In a preferred embodiment, an antenna structure 180 of the mobile device 100 is formed by the feeding radiation element 120, the shorting radiation element 130, the main radiation element 140, the connection radiation element 150, and the auxiliary radiation element 160. For example, the antenna structure 180 may be a 3D (Three-Dimensional) antenna structure. According to practical measurement, if the antenna structure 180 is disposed at the edge 111 of the metal mechanism element 110, the radiation performance of the antenna structure 180 will not tend to be negatively affected by the metal mechanism element 110.

FIG. 2 is a diagram of return loss of the antenna structure 180 of the mobile device 100 according to an embodiment of the invention. The horizontal axis represents the operational frequency (MHz), and the vertical axis represents the return loss (dB). According to the measurement of FIG. 2, the antenna structure 180 of the mobile device 100 can cover a first frequency band FBI and a second frequency band FB2. For example, the first frequency band FB1 may be from 2400 MHz to 2500 MHz, and the second frequency band FB2 may be from 5150 MHz to 5850 MHz. Therefore, the mobile device 100 can support at least the wideband operations of WLAN (Wireless Local Area Network).

The operational principles in some embodiments of the antenna structure 180 of the mobile device 100 are described below. The main radiation element 140, the connection radiation element 150, and the auxiliary radiation element 160 can be excited to generate the first frequency band FB1. The feeding radiation element 120, the shorting radiation element 130, the connection radiation element 150, and the auxiliary radiation element 160 can be excited to generate the second frequency band FB2. According to practical measurements, the variable-width and variable-height design of the antenna structure 180 can help to suppress its inductive characteristics, thereby fine-tuning the impedance matching of the second frequency band FB2 and also increasing its operational bandwidth.

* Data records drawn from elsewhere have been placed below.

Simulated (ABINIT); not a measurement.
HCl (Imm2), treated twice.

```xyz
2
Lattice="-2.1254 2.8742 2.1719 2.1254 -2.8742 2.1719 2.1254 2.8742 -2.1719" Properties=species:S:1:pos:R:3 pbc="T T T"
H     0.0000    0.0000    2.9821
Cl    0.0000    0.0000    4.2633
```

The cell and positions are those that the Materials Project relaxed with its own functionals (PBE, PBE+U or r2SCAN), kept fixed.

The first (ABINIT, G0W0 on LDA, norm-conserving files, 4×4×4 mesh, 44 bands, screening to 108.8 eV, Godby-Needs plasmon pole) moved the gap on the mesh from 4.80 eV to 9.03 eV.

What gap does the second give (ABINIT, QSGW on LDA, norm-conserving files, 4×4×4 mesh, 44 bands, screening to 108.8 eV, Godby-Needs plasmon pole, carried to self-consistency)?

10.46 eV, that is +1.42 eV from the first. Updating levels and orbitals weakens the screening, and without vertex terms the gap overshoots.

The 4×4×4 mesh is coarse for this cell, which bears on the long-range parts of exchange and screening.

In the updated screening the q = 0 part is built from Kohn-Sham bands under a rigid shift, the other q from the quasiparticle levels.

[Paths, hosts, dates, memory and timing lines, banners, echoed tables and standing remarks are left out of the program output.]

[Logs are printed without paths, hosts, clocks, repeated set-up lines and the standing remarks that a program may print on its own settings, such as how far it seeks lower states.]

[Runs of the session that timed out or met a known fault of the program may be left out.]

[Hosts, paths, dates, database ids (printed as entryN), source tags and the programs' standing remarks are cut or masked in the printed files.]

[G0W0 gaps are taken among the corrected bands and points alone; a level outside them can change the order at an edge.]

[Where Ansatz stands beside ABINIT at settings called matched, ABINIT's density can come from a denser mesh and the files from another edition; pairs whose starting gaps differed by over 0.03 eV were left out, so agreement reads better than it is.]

FIG. 3 is a diagram of radiation gain of the antenna structure 180 of the mobile device 100 according to an embodiment of the invention. The horizontal axis represents the operational frequency (MHz), and the vertical axis represents the radiation gain (dBi). According to the measurement of FIG. 3, the radiation gain of the antenna structure 180 of the mobile device 100 can reach −3 dBi or higher within the first frequency band FB1 and the second frequency band FB2 as mentioned above. It can meet the requirement of practical application of a general mobile communication device.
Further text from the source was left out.